By Keith Whamond

Smooth, simple, haunting, beautiful, Coldplay’s sophomore effort, A Rush of Blood to the Head.

And with a fair amount to live up to. The band’s last album, Parachutes, sold 1.4 million copies, backed by the hits “Yellow” and “Trouble”. With all four members, Chris Martin (vocals), Jon Buckland (guitar), Guy Berryman (bass) and Will Champion (drums) still in their early 20s, the band is already being compared to The Smiths, Radiohead, and U2.

It’s with A Rush of Blood to the Head that the band really solidifies their place in the world of music. All of the songs bear a resemblance of those on Parachutes, but with the proper growth.

With the first track, “Politik,” Martin asks us to “Look at Earth from outer space,”an invitation to join the band on a trip for the next 54 minutes.

That’s really what this album is, too; a personal invitation from four British lads to listen to their music. You can feel the acoustic guitars, the pianos, and the drums as though you were sitting in the room with the band when it was recorded. The strict rhyming style, the mournful vocals totally unique to Martin, this is all distinctively Coldplay.

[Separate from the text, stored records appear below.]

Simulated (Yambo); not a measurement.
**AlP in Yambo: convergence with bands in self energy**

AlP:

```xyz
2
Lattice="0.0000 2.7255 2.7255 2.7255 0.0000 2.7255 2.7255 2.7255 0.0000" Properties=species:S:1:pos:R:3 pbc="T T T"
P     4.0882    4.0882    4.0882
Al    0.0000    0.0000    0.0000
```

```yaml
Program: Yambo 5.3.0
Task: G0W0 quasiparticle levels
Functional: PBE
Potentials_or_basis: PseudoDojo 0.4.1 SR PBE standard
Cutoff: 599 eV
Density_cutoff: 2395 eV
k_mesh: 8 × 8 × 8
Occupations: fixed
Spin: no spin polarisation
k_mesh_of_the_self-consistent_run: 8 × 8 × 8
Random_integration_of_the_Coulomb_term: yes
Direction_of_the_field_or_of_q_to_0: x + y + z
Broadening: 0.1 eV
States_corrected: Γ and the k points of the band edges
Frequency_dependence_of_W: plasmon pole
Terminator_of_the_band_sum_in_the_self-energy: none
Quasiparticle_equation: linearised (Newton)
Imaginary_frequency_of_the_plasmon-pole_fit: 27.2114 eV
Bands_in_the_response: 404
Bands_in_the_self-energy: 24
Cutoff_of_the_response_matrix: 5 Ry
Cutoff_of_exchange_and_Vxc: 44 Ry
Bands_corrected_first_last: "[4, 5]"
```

The first single off the album is “In My Place,”which is probably the most commercial of all the songs on the album.

Memorable and catchy, the song still carries the vibe of the band and their new album. “I was scared/tried, and under prepared/but I wait for you,” Martin sings. A bad love life for him means excellent songs for us.

The same beautiful piano playing heard on “Trouble” returns on “Amsterdam,” the album’s closing track, one of the best on the album. “My star is fading/And I see no chance of release/And I know I’m dead on the surface/But I am screaming underneath,” says Martin.

How anyone could pen a work like this and consider himself fading is beyond most mere mortals. “It’s weird how that song got on,” Martin told Billboard magazine, “because it never really had that much attention paid to it. That was probably the song that took us the longest time to write, although it’s actually the simplest song.”

One of the best albums of 2002. Buy it.